Bad column hurts honest reporters

Jesse Cordova - Assistant Sports Editor

Jesse Cordova – Assistant Sports Editor

The only thing that I have in common with Jenni Carlson is my initials.

Carlson, a sports columnist with The Oklahoman, wrote a column about the quarterback controversy at Oklahoma State University that some of you may have read. More of you have probably seen or heard Oklahoma State Head Football Coach Mike Gundy’s response.

In her column, Carlson attacked 21-year-old quarterback Bobby Reid. Did she attack his performance on the field? No. She attacked his character.

“… does he want to be coddled and babied?” asked Carlson in her column.

Folks, there is a right way to criticize a college or amateur athlete and this was NOT it.

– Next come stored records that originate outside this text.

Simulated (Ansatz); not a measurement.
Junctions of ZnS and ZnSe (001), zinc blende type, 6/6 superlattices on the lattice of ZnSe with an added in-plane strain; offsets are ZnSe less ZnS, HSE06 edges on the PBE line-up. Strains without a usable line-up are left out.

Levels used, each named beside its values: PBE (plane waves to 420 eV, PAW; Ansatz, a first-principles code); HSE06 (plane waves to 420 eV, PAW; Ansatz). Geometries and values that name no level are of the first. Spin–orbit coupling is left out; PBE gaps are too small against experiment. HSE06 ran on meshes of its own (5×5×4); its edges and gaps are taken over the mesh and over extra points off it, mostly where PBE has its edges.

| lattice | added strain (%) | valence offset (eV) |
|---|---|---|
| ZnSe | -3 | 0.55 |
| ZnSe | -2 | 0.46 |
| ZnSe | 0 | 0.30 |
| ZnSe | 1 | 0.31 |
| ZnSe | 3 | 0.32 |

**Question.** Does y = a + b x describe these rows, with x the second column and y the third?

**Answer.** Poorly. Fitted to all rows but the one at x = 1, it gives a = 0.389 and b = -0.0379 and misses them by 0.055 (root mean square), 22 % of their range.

It is fair to say a running back fumbled the ball in the end zone or that the quarterback threw an interception. It is not fair to say that the running back has no business in shoulder pads and that the quarterback is a mama’s boy and a softy.

I hear people rambling all the time about how evil the media can be. I am here to tell you that this is not the case. Yes, there are those, like Carlson, who like to stir up controversy with their pieces. But most of us are just out to tell the story.

The way I see it is if you are only in the game to be “that guy” then you have no business calling yourself a journalist.

Please, do us, the real journalists, a favor. When you see something in a newspaper or on the news that just makes you want to slap the reporter, stop, breathe, and ask yourself is this person really a reporter or are they a sensationalist?

The real reporter backs up their comments with this wonderful thing called a source. The sensationalist uses words like “insiders” or “sources close to the coaching staff.”

Here is a little secret, if you are a member of the media; you’re an “insider.”

If you have a press pass, and talk to the coaches and players before and after the game while everyone else is filing out of the stadium or screaming at the person that just cut them off in the parking lot, you are a “source close to the coaching staff.”

That is just a clever way of saying that what they have just written or said is their own opinion.

Quite frankly, I am tired of people like Carlson making it increasingly difficult for honest reporters such as myself to gain a source’s trust.

Before you start calling me a hypocrite, yes, I am criticizing the way some people write. The difference is I am going after a professional, not a kid.